The University of Padova sheds light to Gortys’ early history. The University of Padova has just completed this year’s excavation season in the ancient city of Gortys (Gortyna) in Crete, reporting outstanding results. Directed by Professor Jacopo Bonetto and coordinated by several PhD students and postgraduates of the University of Padova, research has focused on the interior of the Temple of Apollo in the city of Gortys, a huge urban settlement which has an extension of 400 hectares.
The excavation in the sanctuary of Apollo, the location where the first written laws have been found engraved on the base and on the building’s walls, was initiated to reconstruct chronologically the history of the monument, which is placed at the origin of the urban foundation in the 7th century BC. “The investigations were focused on this sanctuary because on one hand it is one of the two main spots around which the city was born in the 7th century B.C. and, secondly, it was the most important sanctuary of the entire island, becoming the headquarters of the Confederation of all the Cretan poleis, the Koinon ton Kreton (or City Cretensium) “clarifies Jacopo Bonetto.

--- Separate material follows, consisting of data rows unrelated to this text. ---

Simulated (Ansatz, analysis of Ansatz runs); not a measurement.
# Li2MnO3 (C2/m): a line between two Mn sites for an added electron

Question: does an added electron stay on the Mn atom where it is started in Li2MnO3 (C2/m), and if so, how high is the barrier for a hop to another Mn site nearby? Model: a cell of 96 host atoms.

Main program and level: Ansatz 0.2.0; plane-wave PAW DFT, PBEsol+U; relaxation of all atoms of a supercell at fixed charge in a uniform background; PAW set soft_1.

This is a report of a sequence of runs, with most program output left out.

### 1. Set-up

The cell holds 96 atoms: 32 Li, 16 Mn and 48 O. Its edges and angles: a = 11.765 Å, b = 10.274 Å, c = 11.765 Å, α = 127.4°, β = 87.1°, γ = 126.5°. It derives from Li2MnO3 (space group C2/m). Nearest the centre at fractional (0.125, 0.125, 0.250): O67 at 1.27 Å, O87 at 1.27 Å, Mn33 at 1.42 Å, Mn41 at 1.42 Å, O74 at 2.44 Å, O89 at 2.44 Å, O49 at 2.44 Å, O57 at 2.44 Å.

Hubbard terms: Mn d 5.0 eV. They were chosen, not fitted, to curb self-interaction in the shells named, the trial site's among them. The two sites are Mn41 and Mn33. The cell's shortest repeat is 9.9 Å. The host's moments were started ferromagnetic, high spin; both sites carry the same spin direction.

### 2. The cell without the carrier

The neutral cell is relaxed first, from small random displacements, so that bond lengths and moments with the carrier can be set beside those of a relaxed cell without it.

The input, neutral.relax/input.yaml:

“The excavation conducted within the sacred has allowed to redefine all the architectural development of the complex, which boasts five building phases that follow one another from 600 BC to 600 AD with the evolution of worship core, made up of the cella, and fundamental external devices altar and of the heroon, a small monument where the city;s founding hero was buried (or revered symbolically), “Bonetto continues.
Still, the findings that emerged from the excavation of 2016 allowed to the team from Padua to answer to two questions always dealt by the archaeological research . “A wise excavation conducted between the slabs of the Roman pavement of the Temple of Apollo cella revealed a limestone floor which points to the 5th century – of which no historical memory had been known from the sanctuary,” says Bonetto. “This result was achieved thanks to the discovery of an extraordinary find which consists of a rare silver coin (stater) issued Knossos and bearing on the one side the famous Minotaur and on the other side the Knossos Labyrinth, which evoked the Athenian myth of Ariadne and the Cretan monster defeated by Theseus.
The piece dates between 440 and 360 BC and allows to “see” that a major renovation of the sanctuary happened at that time, and to illustrate the possible relationship between the two emerging poleis of Gortys and Knossos. Not only that, other doubts and uncertainties have received the first answers: in large pits dug under the 5th -4th century BC floor were recovered ceramic fragments attributed to the Minoan and Mycenaean era, namely the period from c. 1600 1000 BC!
“The importance of this finding is remarkable, up to now,” states Bonetto ‘Gortyna since the site had only given modest traces of Minoan-Mycenaean phases and the birth of the sanctuary of Apollo in the plain. The reason why the sanctuary had been erected away from the agora and the acropolis, was an enigma on the topographical plan. These findings suggest the presence of a settlement before the Greek cities, and in particular may indicate the existence of a cult center located in the same area where the Temple of Apollo was erected; explaining the birth of the Greek sanctuary as a recovery or a continuation of the the ancient Minoan-Mycenaean settlement. Thus we have found a possible link between the Mediterranean pre-history and the civilization of the Greek cities. ”
*Based on a long tradition of Italian presence in Greece through the collaboration with the Italian Archaeological School of Athens, founded in 1909, and the Ministry of Foreign Affairs, the University of Padova is present in Crete since 2002 with the excavation of the Piccolo Teatro next to the Sanctuary of Apollo Pythion Gortys connected to it for the celebration of the liturgy in honor of the god. Subsequently, from 2013 the excavations have moved into the heart of the Sanctuary of Apollo, already explored in the past between 1885 and 1887.